British-born economist Angus Deaton of Princeton University answers questions in a news conference after winning the 2015 economics Nobel Prize on the Princeton University campus in Princeton, New Jersey October 12, 2015. (REUTERS/Dominick Reuter)
BEIJING, Oct. 16 (Xinhuanet) -- Angus Deaton is famous for not only winning the Nobel Prize in economics, but also his achievements in Chinese economy research.
He won the Royal Swedish Academy of Sciences award in economics by devising systems to understand consumption and poverty using household surveys and number crunching.
His book, "The Great Escape: Health, Wealth, and the Origins of Inequality," documented why the world is a better place to live than it used to be, according to the Wall Street Journal.
Below is a list of things Deaton said in his book about the massive shifts in China and India that are changing the world.
-- China and India are the success stories; rapid growth in large countries is an engine that can make a colossal dent in world poverty.

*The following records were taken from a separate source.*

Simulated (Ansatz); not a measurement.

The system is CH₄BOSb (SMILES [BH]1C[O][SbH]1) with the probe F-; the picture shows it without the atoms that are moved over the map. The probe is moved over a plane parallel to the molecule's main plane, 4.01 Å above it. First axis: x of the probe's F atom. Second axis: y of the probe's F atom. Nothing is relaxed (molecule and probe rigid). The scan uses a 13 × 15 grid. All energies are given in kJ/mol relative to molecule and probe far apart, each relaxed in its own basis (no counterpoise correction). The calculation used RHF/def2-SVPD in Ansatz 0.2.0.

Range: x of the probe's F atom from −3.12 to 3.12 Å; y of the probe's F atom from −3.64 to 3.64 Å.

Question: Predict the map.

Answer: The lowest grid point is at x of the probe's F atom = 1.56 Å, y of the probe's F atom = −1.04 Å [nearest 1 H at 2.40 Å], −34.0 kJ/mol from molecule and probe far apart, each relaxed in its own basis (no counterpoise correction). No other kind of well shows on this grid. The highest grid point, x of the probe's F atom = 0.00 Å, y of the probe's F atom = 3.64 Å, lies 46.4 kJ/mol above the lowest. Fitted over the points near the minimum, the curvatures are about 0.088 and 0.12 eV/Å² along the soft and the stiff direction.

-- Although China and India are only two countries, their rapid growth at the end of the century meant that around 40% of the world's population lived in countries that were growing very rapidly.
-- At least over the past half-century the fast-growing countries in one decade have tended not to repeat their performance in the next or subsequent decades. Japan used to be the place that had perpetually high growth, until it didn't any more. China is the current long-run superstar.